3/29/2019
As we end Historically Black Colleges and Universities Awareness Month, we conclude by taking a look at our last three HBCUs in Texas.
According to its website, Jarvis Christian College is private, co-educational, church-related college but it didn’t start out that way. In fact, the soon-to-be-university’s first students were actually twelve elementary school students. The school was founded in 1912 with program instruction beginning in 1913. However, plans for the school started way before that in 1904. A group headed by Mrs. Mary Alphin with the State Organization, Christian Women’s Board of Missions (who contributed $10,000), and Negro Disciples of Christ (who contributed $1,000). Virginia Hearn, State Secretary of Women’s Work, convinced Ida Van Zandt, wife of Major James Jarvis, to donate the 456 acres that the campus currently sits on. Major Jarvis donated the land under the condition the school would be built to educate head, heart, and hand of blacks and to produce useful citizens and earnest Christians.
Throughout the years the school began offering high school programs before those were drop during the 1920s when it became a junior college. From there it went on the 1930s to become a senior college and finally becoming a four-year college in 1939 with the formal charter of Jarvis Christian College. Major recognition came in the 1940s by the Southern Association of Colleges and Schools. JCC gained membership into the association for its accreditation in 1966. It is the only HBCU if the Disciples if Christ Church. Today the school continues to educate with Christian values with the adoption of these guiding principles: scholarship & life-long learning, service, integrity, respect, responsibility, and Christian ethics.
Southwestern Christian College is just east of Dallas, TX in Terrell, TX. The private college is operated by the Churches of Christ. When the college first opened its doors in 1948 it was by G. P. Bowser (educator and minister) in Fort Worth, TX under the name Southern Bible Institute with 45 students in the initial class. Later when the land that Texas Military College became available, the school relocated and changed its name in 1949.
SwCC’s website states that students are offered a holistic educational program that will motivate the student to value and achieve academic excellence within the context of a commitment to moral and spiritual values. In 1973, SwCC became accredited by the Southern Association of Colleges and Schools to award Associate and Bachelor-level degrees.
Keeping on the Christian track a group of ministers of the Christian Methodist Episcopal (CME) Church established Texas College in 1894 with plans for the education of blacks that had been segregated by the Texas education system. The charter issued in 1907 deemed the school as Texas College with the purpose of being an institution that was “designed to operate under the supervision care and ownership of the CME Church in America. The exclusive educational direction was to include the education of youths, male and female, in all branches of a literary, scientific and classical education wherein [all] shall be taught theology, normal training of teachers, music, commercial and industrial training, and agricultural and mechanical sciences.”

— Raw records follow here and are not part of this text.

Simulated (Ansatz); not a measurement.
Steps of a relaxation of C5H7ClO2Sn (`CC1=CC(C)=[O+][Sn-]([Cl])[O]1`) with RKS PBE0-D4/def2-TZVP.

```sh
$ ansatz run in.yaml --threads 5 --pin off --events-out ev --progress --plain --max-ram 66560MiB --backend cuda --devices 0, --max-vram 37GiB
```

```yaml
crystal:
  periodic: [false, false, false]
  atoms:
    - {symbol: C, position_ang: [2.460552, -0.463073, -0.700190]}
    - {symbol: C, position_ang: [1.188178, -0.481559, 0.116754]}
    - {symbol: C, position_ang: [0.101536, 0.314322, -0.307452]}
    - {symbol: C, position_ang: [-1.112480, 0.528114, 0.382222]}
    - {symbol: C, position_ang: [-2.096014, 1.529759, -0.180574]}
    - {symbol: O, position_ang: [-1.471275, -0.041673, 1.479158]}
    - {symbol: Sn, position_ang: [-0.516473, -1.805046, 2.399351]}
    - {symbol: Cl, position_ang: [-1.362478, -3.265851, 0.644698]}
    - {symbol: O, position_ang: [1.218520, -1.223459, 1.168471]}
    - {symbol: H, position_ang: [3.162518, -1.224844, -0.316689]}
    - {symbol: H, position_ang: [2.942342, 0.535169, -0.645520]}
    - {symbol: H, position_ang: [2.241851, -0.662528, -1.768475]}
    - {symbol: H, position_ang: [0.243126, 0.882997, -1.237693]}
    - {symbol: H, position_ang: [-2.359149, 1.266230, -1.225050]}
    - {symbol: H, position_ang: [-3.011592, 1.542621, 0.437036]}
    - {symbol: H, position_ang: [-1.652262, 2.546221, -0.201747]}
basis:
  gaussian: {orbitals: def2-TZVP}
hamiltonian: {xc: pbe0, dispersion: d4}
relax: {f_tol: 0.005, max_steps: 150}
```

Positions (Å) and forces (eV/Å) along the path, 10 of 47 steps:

For a brief period from 1909-1912 Texas College was renamed Phillips University after Bishop Henry Phillips. However, the name was officially changed back in May 1912.
Today, the college continues to strive by operating on several core values that include academic excellence, integrity, perseverance, social responsibility, tolerance, and community service.
Take time out to support all of these wonderful institutions of higher learning. They are in need of your time, dollars, and connections to benefit students today and in the years to come.